A Serial Reading of Our Mutual Friend

This Newberry Seminar is now concluded. It was held in the fall of 2016.

Our Mutual Friend is Charles Dickens’s last completed novel, filled with humor, dark satire, multiple plotlines, and remarkable prose. This seminar considers the book in serial weekly installments (no spoilers) for an engaging in-depth look at Dickens’s literary craft, social criticism, and psychological insight. Eight sessions. For the first session, please read pages 13-51, but please do not read the book’s introduction.

Materials

– Our Mutual Friend, by Charles Dickens. Penguin Classics. ISBN 978-0-140-43497-2. Please note that this particular edition is highly preferred for class discussion.
– Shorter texts, film clips, and works of visual art will be made available online and brought to the seminar sessions.

Seminar Description
Dickens’s last completed novel originally appeared in serial installments from May 1864 to November 1865,  a period that saw some of the most historic changes in the Victorian era. Technology was transforming the way people lived, traveled, learned about the world, and entertained themselves. Our Mutual Friend reflects many of these changes, and this seminar’s serial-reading format allows participants study and discuss the many dimensions of Victorian Britain and the modern world that are revealed by a close literary reading.

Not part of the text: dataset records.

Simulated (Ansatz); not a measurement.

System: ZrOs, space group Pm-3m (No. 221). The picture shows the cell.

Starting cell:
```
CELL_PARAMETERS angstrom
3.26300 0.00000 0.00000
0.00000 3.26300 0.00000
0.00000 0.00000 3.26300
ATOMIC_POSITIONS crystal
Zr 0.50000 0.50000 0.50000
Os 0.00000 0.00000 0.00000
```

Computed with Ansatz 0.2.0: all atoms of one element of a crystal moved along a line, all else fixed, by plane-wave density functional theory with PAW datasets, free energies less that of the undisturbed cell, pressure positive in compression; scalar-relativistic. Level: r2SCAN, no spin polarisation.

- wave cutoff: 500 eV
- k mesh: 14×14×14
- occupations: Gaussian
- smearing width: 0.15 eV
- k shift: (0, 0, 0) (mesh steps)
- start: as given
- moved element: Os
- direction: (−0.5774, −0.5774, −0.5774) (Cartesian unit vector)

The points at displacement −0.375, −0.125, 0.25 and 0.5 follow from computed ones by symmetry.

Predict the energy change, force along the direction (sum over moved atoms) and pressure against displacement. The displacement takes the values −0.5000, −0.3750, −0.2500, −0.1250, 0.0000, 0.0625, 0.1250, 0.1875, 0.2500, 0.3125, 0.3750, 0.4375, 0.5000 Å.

Among the dimensions we will discuss are the turn toward increasingly sophisticated psychological investigation in literature, Dickens’s own innovations in literary form and the author’s troubled personal life at the time of the book’s composition, the vitality of serial publishing, the rise of photography, the popularity of theater, magic lantern shows, and other visual spectacles, and the economic contradictions of the Victorian metropolis.

Like my Newberry Seminar on George Eliot’s Middlemarch (Fall 2015), this seminar will invite readers to approximate the experience of Dickens’s original readers by reading and discussing the novel in parts. Dickens divided Our Mutual Friend into twenty monthly installments of three or four chapters each, and these installments will form the framework of the seminar readings. Like my earlier seminar (and my Loyola course before that), I have divided the original installments of the novel into reading portions of 100-120 pages per week. This allows participants to pay close attention to the way the original installments sent readers off for discussion and speculation, and how subsequent installments brought readers back into the story. In addition, each week as we discuss the reading block at hand we will also view related short texts, images, and film clips online and in class.

Schedule (updated 8/24/16)

Week 1
Chapters 1.1-1.4 (13-51) To be read ahead of the first class.
Theme: Reading and Serialization

Week 2
Chapters 1.5-1.11 (52-146)
Theme: Psychology and Literary Form

Week 3
Chapters 1.12-2.3 (147-254)
Theme: Money, Profit, and Poverty

Week 4
Chapters 2.4-2.13 (254-372)
Theme: Victorian Illustrations

Week 5
Chapters 2.14-3.7 (372-495)
Theme: Dickens’s Life

Week 6
Chapters 3.8-3.17 (495-614)
Theme: London Theatricals

Week 7
Chapters 4.1-4.7 (617-696)
Theme: Detective Fiction

Week 8
Chapters 4.8-end (696-800)
Theme: Concluding Thoughts

Image: “Pa’s Lodger and Pa’s Daughter.” Illustration by Marcus Stone for Dickens’s Our Mutual Friend. Scanned by Philip V. Allingham for The Victorian Web. See also the web page by UC Santa Cruz.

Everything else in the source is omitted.